Sunday, February 22, 2015

Internship PREP

Written by: Jaharra Simmons
Howard University CO 2016

Landing your dream internship may seem a little challenging but with a little guidance it can be a breeze. The following steps can make this process just a tad bit easier.
      Research: There’s nothing worse than spending an entire summer at an internship that you hate, so research is key. Do as much research as possible while applying to internships, this can ensure that you will enjoy your experience more.
      Network: Building relationships with recruiters is a great way to stand out from your peers. Subtle communication such as a few emails per week and attending information sessions shows these recruiters that you are serious about the opportunities they’re offering.

·        Resume Critiques: Having your resume critiqued by a professor or even an industry professional can be very helpful. When working on your resume, make sure you are tailoring it to the industry you are interested in entering. This shows the employer that you’re qualified for the position and gets right to the point in detailing your experience or knowledge about the industry and the particular company you are pursuing. 

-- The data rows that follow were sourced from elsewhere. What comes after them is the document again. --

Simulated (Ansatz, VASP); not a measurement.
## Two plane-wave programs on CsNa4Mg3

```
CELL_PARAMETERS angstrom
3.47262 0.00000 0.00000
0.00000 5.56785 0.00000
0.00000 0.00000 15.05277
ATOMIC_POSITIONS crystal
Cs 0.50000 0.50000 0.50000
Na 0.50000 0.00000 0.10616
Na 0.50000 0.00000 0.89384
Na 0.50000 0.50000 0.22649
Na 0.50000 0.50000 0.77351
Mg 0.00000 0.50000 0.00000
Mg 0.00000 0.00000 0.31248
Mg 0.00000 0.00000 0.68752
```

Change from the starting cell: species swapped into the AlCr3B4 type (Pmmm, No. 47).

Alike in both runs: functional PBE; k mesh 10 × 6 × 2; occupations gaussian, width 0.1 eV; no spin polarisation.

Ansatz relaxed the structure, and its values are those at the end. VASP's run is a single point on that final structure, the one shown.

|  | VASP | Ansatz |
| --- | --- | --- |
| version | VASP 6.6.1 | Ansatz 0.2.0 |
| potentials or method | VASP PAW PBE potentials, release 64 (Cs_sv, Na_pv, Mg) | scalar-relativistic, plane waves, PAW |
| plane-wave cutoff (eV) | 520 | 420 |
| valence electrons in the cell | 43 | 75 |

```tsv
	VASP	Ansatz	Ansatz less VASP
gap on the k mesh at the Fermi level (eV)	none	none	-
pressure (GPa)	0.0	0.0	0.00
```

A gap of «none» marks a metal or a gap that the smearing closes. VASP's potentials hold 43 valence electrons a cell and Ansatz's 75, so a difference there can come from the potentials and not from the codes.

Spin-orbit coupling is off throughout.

·         Mock Interviews: It’s best to be prepared so a practice interview can do nothing but help. This can prepare you for the actual interview process and equip you with answers for questions the employer will possibly ask. Look up the company on websites like, and you can find specific questions that the company tends to ask during interviews. Ask a roommate, classmate, professor or counselor who is invested in your success to conduct your mock interview. 

·         First Impressions: Before you go to the interview make sure you do your research on the company’s corporate culture. This will consist of the dress code, core values and overall feel of the company. Make sure when going to the interview you appear as if you already work there, dress to fit the part and appeal to the company’s culture in the best interview attire that you own. Also, research the history of the company so you seem knowledgeable and up-to-date on the current happenings within the company and how they are performing against competitors.

I hope these tips help in landing your dream internship. Also remember, confidence and persistence is key and the employer will notice your efforts!  

Editorial Credit
- Jaharra Simmons Spring 2015 

1 comment:

  1. This is a great article and as an IT Manager, I agree with 100% of it!

    - As Jaharra said, it is very important to research both the company and the position to show that you are well versed in both. It is absolutely essential that you ask questions during an interview to show that you've "done your homework". However, stay away from the "what's in it for me" type of questions.

    - In many industries, recruiters search resumes by looking for special key word matches. Therefore, it's very important that your resume has as many key words, or "buzz words" as possible. Be sure to research some key terms associated with the position that you're applying for and strategically incorporate them into your resume. Make sure your resume reflects the skills required for the position you're applying for as well. It may help to have multiple versions of your resume too.

    - First impressions are big! Remember that you are judged from the moment you walk into the waiting room to be interviewed. Typically, hiring managers decide whether or not they're going to hire you within the first couple of minutes of meeting you, so always strive to make the best impression from the start.

    - The more you practice interviewing, the better you will become and the more comfortable you will become when the real interview occurs. Be sure to practice what you plan on saying, but make sure you practice your body language too. 70% of communication comes from your body language and it speaks louder than what comes out of your mouth. Think about it: someone who is slouched down in their chair avoiding eye contact with the recruiter and appearing disengaged saying "I am the best person for the position" translates to "I'm here for the interview, but I really don't care about the job, I'm not confident in my abilities, and I may not put my best effort forward if you hire me".